BOB: From WNYC in New York this is On the Media, I’m Bob Garfield.
BROOKE: And I’m Brooke Gladstone.We’re gathered here today to celebrate a time honored tradition. Well, maybe not celebrate. And maybe not honored. But certainly timely. The political lie.
STEPHANOPOULOS: You know, the police say that didn't happen and all those rumors have been on the Internet for some time. So did you misspeak yesterday?
TRUMP: It did happen. I saw it.
STEPHANOPOULOS: You saw that --
TRUMP: It was on television. I saw it.
STEPHANOPOULOS: -- with your own eyes?
BROOKE: ABC’s George Stephanopoulos, questioning Donald Trump on the latest of his dubious claims.
TRUMP: George, it did happen.
STEPHANOPOULOS: Police say it didn't happen.
TRUMP: There were people cheering on the other side of New Jersey, where you have large Arab populations. They were cheering as the World Trade Center came down.
BOB: Ah, the political lie. Not new, but somehow more prominent during this election season than ever before. Perhaps because one of the chief falsifiers is so unabashedly unrepentant, much to the frustration of those with the job of challenging him. NBC’s Chuck Todd:
TODD: Mister Trump, if I said, well people have said Mister Trump is not worth 10 billion dollars you would say that’s crazy. You’re running for President of the United States! Your words matter! Truthfulness matters! Fact-based stuff matters, No?
TRUMP: Take it easy Chuck, just play cool.
BROOKE: Donald Trump may be the most flamboyant of this year’s crop of fabricators, but it is a stunningly mendacious election season. And so we decided to begin this week’s show with a taxonomy of political lies…
Let’s start with lies of omission - withholding key facts or context that renders the claim untrue
OBAMA: If you like your healthcare, you can keep it.
BROOKE: The president made a promise he knew would be impossible to keep. Obamacare did allow for the continuation of current health plans, but only if they complied with strict rules, many did not. And then there are lies of distortion.
TRUMP: We have 93 million people out of work...they look for jobs, they give up, and all of a sudden, statistically, they’re considered employed
BROOKE: Can it be? 93 million people don’t work? Yup, but that includes nearly 38 million people of retirement age, 10 million stay at home moms, roughly 6 million students, 9 million on disability.
Lies of exaggeration
SANDERS: We spend twice as much per capita on health care as any other nation on Earth.

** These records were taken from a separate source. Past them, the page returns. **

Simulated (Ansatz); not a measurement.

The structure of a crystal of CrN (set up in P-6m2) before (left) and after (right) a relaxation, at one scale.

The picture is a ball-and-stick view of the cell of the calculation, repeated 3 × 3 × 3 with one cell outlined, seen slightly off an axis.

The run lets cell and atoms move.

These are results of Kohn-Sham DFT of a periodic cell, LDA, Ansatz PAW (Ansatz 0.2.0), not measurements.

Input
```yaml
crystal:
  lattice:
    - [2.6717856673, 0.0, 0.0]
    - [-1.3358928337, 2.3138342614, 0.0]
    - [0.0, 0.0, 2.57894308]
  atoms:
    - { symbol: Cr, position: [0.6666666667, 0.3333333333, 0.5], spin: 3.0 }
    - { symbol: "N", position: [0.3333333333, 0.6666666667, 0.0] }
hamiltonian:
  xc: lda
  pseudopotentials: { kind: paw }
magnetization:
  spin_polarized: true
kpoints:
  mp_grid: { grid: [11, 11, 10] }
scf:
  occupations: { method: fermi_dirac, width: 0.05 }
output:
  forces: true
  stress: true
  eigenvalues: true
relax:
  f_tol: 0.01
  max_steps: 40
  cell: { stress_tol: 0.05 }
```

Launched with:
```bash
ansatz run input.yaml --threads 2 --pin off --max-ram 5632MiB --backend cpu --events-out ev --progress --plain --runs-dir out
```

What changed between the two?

BROOKE: We do spend more per capita. But not twice as much. Then there are those adorable lies of personal biography.
CARSON: I was offered a full scholarship to West Point.
BROOKE: That’s so wrong it’s hilarious. But everybody does it. There are lies of invention. You know, when candidates appear to go into a fugue state.
RUBIO: "Welders make more money than philosophers” [Rubioo_welder].
BROOKE: And of course, the bald-faced lie. Very popular these days.
CRUZ: The Iran deal trusts the Iranians to inspect themselves.
FIORINA:Obamacare isn't helping anyone.
CARSON: Every time we raise the minimum wage, the number of jobless people increases.
BUSH: The federal government right now does not deport criminals.
RUBIO Human activity is not "causing these dramatic changes to our climate.
BROOKE: And every season.
CLINTON: I remember landing under sniper fire.
CLINTON: I did not have sexual relations with that woman.
BROOKE: And though I’m sure you could slice and dice these categories ever finer, I’ll end with the lie that has its basis in the feeling it must be true, even when all the evidence shrieks otherwise. That’s clung to, even as it molders in its grave. Like the lie about weapons of mass destruction in Iraq. Or this immortal formulation from Ronald Reagan:
REAGAN: A few months ago I told the American people I did not trade arms for hostages. My heart and my best intentions still tell me that's true, but the facts and the evidence tell me it is not.